UC Santa Barbara

The development of integrated photonics has played an important role in the proliferation of high-speed telecommunications, and has the potential to impact numerous applications including precision metrology, sensing, navigation, imaging, and computation. For virtually all such optical systems, optical loss represents a key performance metric. Achieving extremely low optical loss often requires a corresponding increase in the device footprint. This work explores a regime in integrated photonics in which optical loss at parity with the world-record-lowest loss in any integrated platform is achieved, but in a form factor that is planar, fabricated using conventional CMOS processes, and an order of magnitude smaller in footprint. While prior works with comparable loss were been limited by device size and integration limitations to single-device demonstrations, the improved silicon-nitride waveguide platform presented herein enables higher photonic integrated circuit (PIC) complexity than previously explored. These properties are used to create several novel integrated devices, including ultra-high Q and record-high finesse integrated optical resonators, a hybrid-integrated laser with fiber-laser coherence properties, a low-noise microcomb source, a single-mode Raman laser, and a twenty-three meter integrated optical delay line.

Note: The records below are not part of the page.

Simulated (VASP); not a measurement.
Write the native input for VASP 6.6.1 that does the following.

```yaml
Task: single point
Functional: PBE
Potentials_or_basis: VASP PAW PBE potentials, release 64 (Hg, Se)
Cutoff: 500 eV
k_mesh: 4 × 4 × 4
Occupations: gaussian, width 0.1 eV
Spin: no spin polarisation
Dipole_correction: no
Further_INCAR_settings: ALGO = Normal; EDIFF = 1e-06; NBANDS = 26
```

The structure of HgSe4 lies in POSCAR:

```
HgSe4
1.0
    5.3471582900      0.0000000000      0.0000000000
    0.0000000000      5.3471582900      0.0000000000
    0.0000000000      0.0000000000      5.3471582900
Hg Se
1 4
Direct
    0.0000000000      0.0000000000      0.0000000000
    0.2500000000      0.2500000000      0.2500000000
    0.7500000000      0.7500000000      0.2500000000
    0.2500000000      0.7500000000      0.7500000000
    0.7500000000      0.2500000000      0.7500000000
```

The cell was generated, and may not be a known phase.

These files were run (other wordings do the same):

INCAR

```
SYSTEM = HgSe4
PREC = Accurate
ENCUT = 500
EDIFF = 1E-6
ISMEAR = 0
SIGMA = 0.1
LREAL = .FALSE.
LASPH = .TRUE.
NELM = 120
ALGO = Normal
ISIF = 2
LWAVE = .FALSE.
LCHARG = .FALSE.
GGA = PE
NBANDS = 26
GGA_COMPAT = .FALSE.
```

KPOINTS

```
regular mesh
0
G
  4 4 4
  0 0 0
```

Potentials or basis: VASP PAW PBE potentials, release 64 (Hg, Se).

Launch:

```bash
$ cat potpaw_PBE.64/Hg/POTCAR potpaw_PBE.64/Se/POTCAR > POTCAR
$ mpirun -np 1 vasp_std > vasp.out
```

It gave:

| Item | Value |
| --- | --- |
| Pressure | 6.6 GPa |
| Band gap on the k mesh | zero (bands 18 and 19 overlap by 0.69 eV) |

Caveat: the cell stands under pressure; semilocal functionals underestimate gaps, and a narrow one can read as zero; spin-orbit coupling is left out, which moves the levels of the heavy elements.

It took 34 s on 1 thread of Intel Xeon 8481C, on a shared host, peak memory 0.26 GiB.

While the first part of this thesis thus explores capabilities intrinsic to integrated silicon nitride waveguides, the latter part of the thesis develops novel processing techniques to enable these high performance PICs to interface with other electrical and optical components. A deuterated silicon dioxide thin-film deposition is developed to enable integration of such silicon nitride PICs with active optical materials, enabling the demonstration of a heterogeneous laser. Piezoelectric tuning of silicon nitride resonators is also explored, which could allow silicon nitride PICs to be reconfigured with dramatically lower power consumption. Finally, a study is presented on extending the benefits and designs of ultra-low loss silicon nitride waveguides to silicon-on-insulator waveguides, which are an attractive platform for many ultra-low loss PICs due to preexisting silicon photonics infrastructure.